This Article seeks to advance the use of mass tort class actions and proposes that they are not only appropriate, but desirable, when evaluated against the backdrop of substantive tort law policies. Moreover, the substantive goals of tort law as applied in the mass tort context support the conclusion that the individualized case-by-case adjudication standard, as applied through our adversary system as it is presently constituted, fails to further the search for fairness as well as truth in the mass tort context, and therefore, does not achieve the fairness or justice that we seek through our judicial process.
The guiding principle of this Article's thesis is that the judiciary, as well as other opponents of the mass tort class action, has an unnecessarily "proceduralist" perspective on the class action tool, with an inordinate fear of the "mass" side of the equation. That fear stems from the proceduralist's concern with the traditional right to individualized, case-by-case adjudication and the judicial system's perceived need to maintain and insure its integrity only through that traditional adversary system. This Article proposes that the proper definition of the mass tort class action requires a greater focus on the "tort" side of the "mass tort" equation. The proceduralist view is concerned with the generic effect of a particular procedure on the fairness and efficiency of the judicial system, not with its effect on the underlying substantive rule in issue. Torts theorists, on the other hand, focus on the effect of application of the rule in issue on behavioral, cultural, political, societal, and other goals on which the rule is founded. At bottom, the procedure enables the substance; it gives purpose and promise to the goals the substance seeks to accomplish. To enable the goals of the tort responsibility rules to operate in the context of the mass produced harms of the Twentieth and Twenty-First Centuries, the class action, or some reform of the adversary system as it is currently constituted, must be available.

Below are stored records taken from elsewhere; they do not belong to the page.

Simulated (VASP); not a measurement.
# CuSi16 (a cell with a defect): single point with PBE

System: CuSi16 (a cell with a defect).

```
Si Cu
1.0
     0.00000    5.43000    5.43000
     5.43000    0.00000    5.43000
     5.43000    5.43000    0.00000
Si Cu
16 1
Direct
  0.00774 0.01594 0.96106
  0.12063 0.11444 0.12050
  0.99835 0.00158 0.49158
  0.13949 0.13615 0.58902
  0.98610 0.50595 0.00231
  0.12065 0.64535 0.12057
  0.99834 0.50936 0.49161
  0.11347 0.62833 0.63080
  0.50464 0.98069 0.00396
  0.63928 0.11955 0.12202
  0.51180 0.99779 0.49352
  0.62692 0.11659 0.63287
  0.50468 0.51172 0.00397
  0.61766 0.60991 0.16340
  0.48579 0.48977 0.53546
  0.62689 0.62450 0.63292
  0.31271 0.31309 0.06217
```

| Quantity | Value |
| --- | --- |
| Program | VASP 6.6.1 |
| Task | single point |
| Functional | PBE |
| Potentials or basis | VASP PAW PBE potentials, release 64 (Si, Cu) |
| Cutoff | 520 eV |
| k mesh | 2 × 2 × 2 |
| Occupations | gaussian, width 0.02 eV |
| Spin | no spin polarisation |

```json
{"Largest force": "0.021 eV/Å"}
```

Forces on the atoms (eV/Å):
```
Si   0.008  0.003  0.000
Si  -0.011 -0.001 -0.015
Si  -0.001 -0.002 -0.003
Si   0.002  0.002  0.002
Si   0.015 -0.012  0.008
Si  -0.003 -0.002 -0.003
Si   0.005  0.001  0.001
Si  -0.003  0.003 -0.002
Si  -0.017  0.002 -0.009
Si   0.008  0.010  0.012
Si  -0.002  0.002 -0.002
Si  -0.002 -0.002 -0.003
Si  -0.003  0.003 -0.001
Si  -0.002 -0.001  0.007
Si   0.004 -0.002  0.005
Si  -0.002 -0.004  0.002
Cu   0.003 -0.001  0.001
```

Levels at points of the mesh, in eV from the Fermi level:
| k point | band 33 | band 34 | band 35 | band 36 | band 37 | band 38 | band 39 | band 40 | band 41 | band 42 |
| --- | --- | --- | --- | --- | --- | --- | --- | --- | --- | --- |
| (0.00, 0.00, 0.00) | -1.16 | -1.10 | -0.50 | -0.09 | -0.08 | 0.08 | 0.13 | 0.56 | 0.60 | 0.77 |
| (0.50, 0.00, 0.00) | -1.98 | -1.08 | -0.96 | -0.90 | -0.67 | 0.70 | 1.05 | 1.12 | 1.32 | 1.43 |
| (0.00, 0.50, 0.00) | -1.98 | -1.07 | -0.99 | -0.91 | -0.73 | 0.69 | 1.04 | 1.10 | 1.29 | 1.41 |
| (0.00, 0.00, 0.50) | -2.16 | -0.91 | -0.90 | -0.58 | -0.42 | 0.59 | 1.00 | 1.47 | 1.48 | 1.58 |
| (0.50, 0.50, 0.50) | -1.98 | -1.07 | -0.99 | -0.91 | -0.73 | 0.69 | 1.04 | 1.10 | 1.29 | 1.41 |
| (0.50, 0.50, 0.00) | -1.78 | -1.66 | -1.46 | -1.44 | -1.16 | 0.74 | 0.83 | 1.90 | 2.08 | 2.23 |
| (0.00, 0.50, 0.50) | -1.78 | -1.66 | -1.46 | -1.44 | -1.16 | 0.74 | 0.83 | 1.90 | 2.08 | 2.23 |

Rule 23 of the Federal Rules of Civil Procedure, permitting class actions, forms the basis for this Article's analysis of the mass tort class action. This Article focuses on litigation and not settlement classes because tort responsibility rules are likely to be fully evaluated in public litigation and not through private settlement. Even though a significant number of civil actions are settled, situations often exist where settlement only comes after determinations by the judicial system of responsibility-the asbestos and Dalkon Shield litigation history speaks loudly on this point. The resolution of liability by virtue of the limited issue class, as attempted in Castano v. The American Tobacco Company and In re Rhone-Poulenc Rorer, Inc., is, therefore, an important component of effectuating tort responsibility values. Defendants often fear litigation class actions precisely because the extent of the harm caused by the allegedly tortious conduct is so great. When one institutional defendant is opposed by one individual claimant, the extent of the defendant's failed responsibility can be masked in many ways-behind the victim's own contributory fault or lack of causation or the fact-quagmire of proximate cause. When an entire industry is opposed by substantially all those harmed by the defendants' failure of responsibility, that industry cannot so easily hide its irresponsibility behind individual causation and defenses that shift the focus from the defendants' irresponsibility. Defendants might be expected to staunchly oppose class actions on liability—the individualized adjudication model provides them with as many chances to escape responsibility as there are victims.
This Article proceeds, then, to advance the use of the litigation class action. Part I describes the goals of the device and provides a historical background on the use and underuse of class actions in mass torts cases. Then, Part II explores the recent court of appeals and trial court cases dealing with class certification in mass tort cases and identifies the rationales given for those holdings, both for and against certification, though most of those cases are against certification. Part III responds to the criticisms of mass tort class actions and identifies and explains the important reasons that support class action certification in the mass tort context. This Part argues that the appropriate use of the mass tort class action is consistent both with the goals of judicial system integrity and fairness to litigants-goals so often identified as reasons to deny class action certification. Part IV explains why the goals of tort law can be effectively pursued in mass tort cases through judicial aggregation methods like the class action. Further, in response to the proceduralists concern about judicial integrity, Part V explores some basic tenets of the concept of judicial integrity and concludes that any loss of judicial integrity resulting from mass tort class actions comes not from the use of the class action method, but rather, from the unreasonable and unnecessary rejection of the class action method resulting from an overly aggressive commitment to the individualized litigation model. Part V proposes the increased use of the limited issue class action as a way to balance the substantive tort and procedural integrity concerns.